Sogno Insperato: Talking Art and Football on Radio 12to12
From the Ultras Stand to the Curatorial Table
On March 29th, I had the pleasure of joining the podcast Sogno Insperato. Incursioni tra calcio e arte, hosted as part of Radio 12to12, a 24-hour live broadcast by Fuorisedia for the CLOSER festival—a contemporary art program inspired by the legacy of Guglielmo Marconi.
Together with Roberto Colozza, Cristiano Carotti, and Giovanni De Cataldo, I was invited by Emanuele Rinaldo Meschini and Jacopo de Blasio to reflect on how football intersects with artistic and research-based practices. The conversation flowed freely, with all the contradictions and beauty that football always brings with it—ritual, symbolism, violence, choreography, community, and myth.
During the podcast, I spoke about my long-term photographic project Ultras Youth, which investigates the visual identity and ritual grammar of ultras communities across continents. I also had the opportunity to share insights from Art and Football, the curatorial platform I created to explore the connection between contemporary art and football culture.

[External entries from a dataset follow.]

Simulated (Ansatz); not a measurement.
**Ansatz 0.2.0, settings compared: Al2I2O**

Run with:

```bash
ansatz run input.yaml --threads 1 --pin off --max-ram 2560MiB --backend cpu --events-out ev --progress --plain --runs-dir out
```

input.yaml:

We discussed ultras not just as fans but as cultural agents, capable of producing aesthetics, politics, and alternative narratives. I believe that football—like art—is a language of complexity, and any attempt to study it must go beyond cliché and sensationalism.
The title “Sogno Insperato” (“An Unexpected Dream”) was inspired by a quote from Cesare Benedetti, a Roma midfielder and painter trained by de Chirico. It perfectly encapsulates how football, like painting, can give unexpected shape to inner desires and trajectories we never imagined possible.